EX-4.8 24 ex48_2.htm EXHIBIT 4.8

Exhibit 4.8

 

English Language Summary of the Extrafarma Share Purchase and Sale Agreement, dated May 18, 2021

Parties to the Agreement and Purchased Shares

On May 18, 2021, Ipiranga Produtos de Petróleo S/A (“Seller”), together with Ultrapar Participações S/A (“Ultrapar”), as Intervening Party, entered into the Sale and Purchase Agreement of Shares and Other Covenants (“SPA”) for the sale of up to the entirety of the Seller’s equity interest in Imifarma Produtos Farmacêuticos e Cosméticos S/A (“Extrafarma”) to Empreendimentos Pague Menos S/A (“Buyer”) (“Sale”).  

Purchase Price 

Pursuant to the SPA, the total purchase price is R$600,103,385.88 (six hundred million, one hundred and three thousand, three hundred and eighty-five Brazilian reais and eighty-eight cents), which shall be paid in three installments, with 50% of the total purchase price to be paid on the closing date of the Sale and 25% of the total purchase price to be paid on each of the first and the second anniversary of the closing date of the Sale.

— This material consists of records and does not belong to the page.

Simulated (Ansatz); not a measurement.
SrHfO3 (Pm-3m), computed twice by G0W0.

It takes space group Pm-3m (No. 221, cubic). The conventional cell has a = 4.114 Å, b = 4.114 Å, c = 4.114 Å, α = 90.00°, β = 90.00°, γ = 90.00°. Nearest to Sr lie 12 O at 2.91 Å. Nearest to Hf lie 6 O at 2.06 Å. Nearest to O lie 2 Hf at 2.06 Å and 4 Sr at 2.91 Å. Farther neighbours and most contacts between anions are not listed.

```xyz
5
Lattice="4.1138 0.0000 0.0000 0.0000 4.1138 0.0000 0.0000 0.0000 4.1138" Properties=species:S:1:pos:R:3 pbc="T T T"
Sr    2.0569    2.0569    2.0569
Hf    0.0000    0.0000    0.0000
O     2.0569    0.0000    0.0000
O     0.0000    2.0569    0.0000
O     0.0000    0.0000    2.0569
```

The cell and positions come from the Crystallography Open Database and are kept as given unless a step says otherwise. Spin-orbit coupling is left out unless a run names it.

The purchase price is subject to (i) a preliminary price adjustment, to occur up to 5 (five) business days before the closing date of the Sale based on each of the estimated working capital and the estimated net debt of Extrafarma as set forth in the estimated balance sheet dated the closing date of the Sale to be furnished by the Seller to the Buyer, and (ii) a final price adjustment, to occur up to 90 (ninety) days after the closing date of the Sale, based on each of the estimated working capital and the estimated net debt of Extrafarma as set forth in the estimated balance sheet dated the closing date of the Sale to be prepared by the Buyer.

Representations and Warranties

The SPA includes market standard representations and warranties provided by each of the Seller, Extrafarma and the Buyer, including, but not limited to, (i) the constitution, valid existence and good standing of each of the Seller, Extrafarma, and the Buyer, (ii) the validity and enforceability of the SPA, (iii) the legal capacity and the absence of consents needed for the execution of the SPA, (iv) the financial capacity of the Buyer, (v) the Seller’s clear title to the shares sold under the SPA and compliance with the procedures related to the exercise of Ultrapar’s shareholders’ preemptive rights to purchase such shares, (vi) Extrafarma’s articles of association, accounts, books and financial statements; (vii) the absence of existing defaults, (viii) Extrafarma’s assets, (ix) litigation, (x) intellectual property, (xi) administrative authorizations and licenses, (xii) environmental matters; and (xiii) other matters related to Extrafarma’s business and operations.

Conditions Precedent for Closing

Pursuant to the SPA, the closing of the Sale is subject to certain conditions precedent, including: (i) the approval of the Sale by the Brazilian antitrust authorities (Conselho Administrativo de Defesa Econômica (CADE); (ii) the performance of all obligations undertaken by the parties under the SPA; (iii) the accuracy of all representations and warranties made by the parties, in all material aspects, as of each of the execution date of the SPA and the closing date of the Sale; (iv) the absence of any law, regulation or order preventing the consummation of the Sale as of its closing date; (v) the consummation of Extrafarma’s corporate reorganization as set forth in the SPA; (vii) the non-occurrence of any material adverse event, as set forth in the SPA; (viii) the exercise of certain preemptive rights of the shareholders of Ultrapar not resulting in their equity interest being in excess of 15% of Extrafarma’s share capital following the closing of the Sale; and (ix) the obtainment by Extrafarma of all third party material consents to carry out the transaction.

Dispute Resolution, Jurisdiction and Governing Law

All disputes or controversies arising out of, relating to or entered into in connection with SPA, shall be finally settled pursuant to and in accordance with the laws of Brazil and are subject to arbitration the Brazilian stock exchange B3 S.A. – Brasil, Bolsa, Balcão (Câmara de Arbitragem do Mercado). Pursuant to the SPA, the seat of arbitration shall be São Paulo, State of São Paulo, Brazil and the arbitration proceeding shall be conducted in Portuguese.